The company showed significant increases in sales on a constant currency basis in three of its global markets. Europe/Middle East/Africa saw a 9.9 percent sale gain to $210.1 million. Japan experienced a 7.6 percent increase to $219 million. And Korea had a 24.4 percent gain to $176 million. The rest of the world experienced a 0.6 percent decline in sales on a constant currency basis to $162.7 million.

In terms of its product lines, golf ball sales fell 3.7 percent on the year to $513.9 million, while golf clubs posted a gain of 9.8 percent to $431 million, Titleist golf gear sales grew 5.5 percent to $136.2 million, and FootJoy golf wear saw a 3.6 percent increase to $433.1 million.

Off the course Acushnet has attracted the attention of retail giant Costco, which filed a federal lawsuit on March 17 defending its right to sell its Kirkland Signature brand of golf balls while asking the court to invalidate a number of Acushnet golf ball patents.

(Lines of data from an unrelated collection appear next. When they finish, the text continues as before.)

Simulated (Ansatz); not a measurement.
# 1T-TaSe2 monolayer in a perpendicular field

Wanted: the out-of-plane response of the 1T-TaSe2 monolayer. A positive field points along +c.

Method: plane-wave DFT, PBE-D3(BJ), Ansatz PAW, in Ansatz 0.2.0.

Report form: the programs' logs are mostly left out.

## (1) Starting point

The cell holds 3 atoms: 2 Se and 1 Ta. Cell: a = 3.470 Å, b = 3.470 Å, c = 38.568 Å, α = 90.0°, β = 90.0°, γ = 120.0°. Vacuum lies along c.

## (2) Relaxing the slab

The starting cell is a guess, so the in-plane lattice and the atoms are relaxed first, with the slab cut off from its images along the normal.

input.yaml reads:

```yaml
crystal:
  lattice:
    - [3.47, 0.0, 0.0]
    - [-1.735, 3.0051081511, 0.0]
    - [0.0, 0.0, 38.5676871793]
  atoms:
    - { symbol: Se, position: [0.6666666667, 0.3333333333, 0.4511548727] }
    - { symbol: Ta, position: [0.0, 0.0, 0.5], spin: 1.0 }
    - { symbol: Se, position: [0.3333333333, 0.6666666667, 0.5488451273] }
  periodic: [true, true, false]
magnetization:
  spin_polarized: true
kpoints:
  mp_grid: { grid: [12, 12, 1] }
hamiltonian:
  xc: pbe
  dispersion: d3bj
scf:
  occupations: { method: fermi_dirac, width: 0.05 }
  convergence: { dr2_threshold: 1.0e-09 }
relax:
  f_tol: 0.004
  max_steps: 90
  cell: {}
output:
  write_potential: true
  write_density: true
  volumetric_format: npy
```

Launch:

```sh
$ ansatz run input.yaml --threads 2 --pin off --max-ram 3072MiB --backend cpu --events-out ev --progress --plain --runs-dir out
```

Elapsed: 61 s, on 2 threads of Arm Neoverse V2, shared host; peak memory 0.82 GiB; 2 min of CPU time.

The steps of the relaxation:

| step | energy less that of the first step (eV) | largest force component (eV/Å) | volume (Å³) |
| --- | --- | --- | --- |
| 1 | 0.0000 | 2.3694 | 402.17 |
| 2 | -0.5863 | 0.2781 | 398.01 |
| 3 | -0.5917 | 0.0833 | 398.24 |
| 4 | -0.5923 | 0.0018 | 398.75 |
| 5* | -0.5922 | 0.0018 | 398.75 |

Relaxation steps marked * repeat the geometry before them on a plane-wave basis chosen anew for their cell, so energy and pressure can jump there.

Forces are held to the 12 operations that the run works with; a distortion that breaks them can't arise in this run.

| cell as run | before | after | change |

Golf Digest magazine reported that Costco filed the suit as a pre-emptive strike after Acushnet sent the retailer a letter asking it to stop selling the Kirkland ball, which has many of the same chemical qualities of Acushnet’s market-leading Titleist ProV1 and ProV1x balls but retails for significantly less – $15 per dozen compared with the Titleist’s $50 per dozen price tag.

The lawsuit is likely to take a long time to be resolved, given Acushnet’s past defense of its golf ball patent portfolio.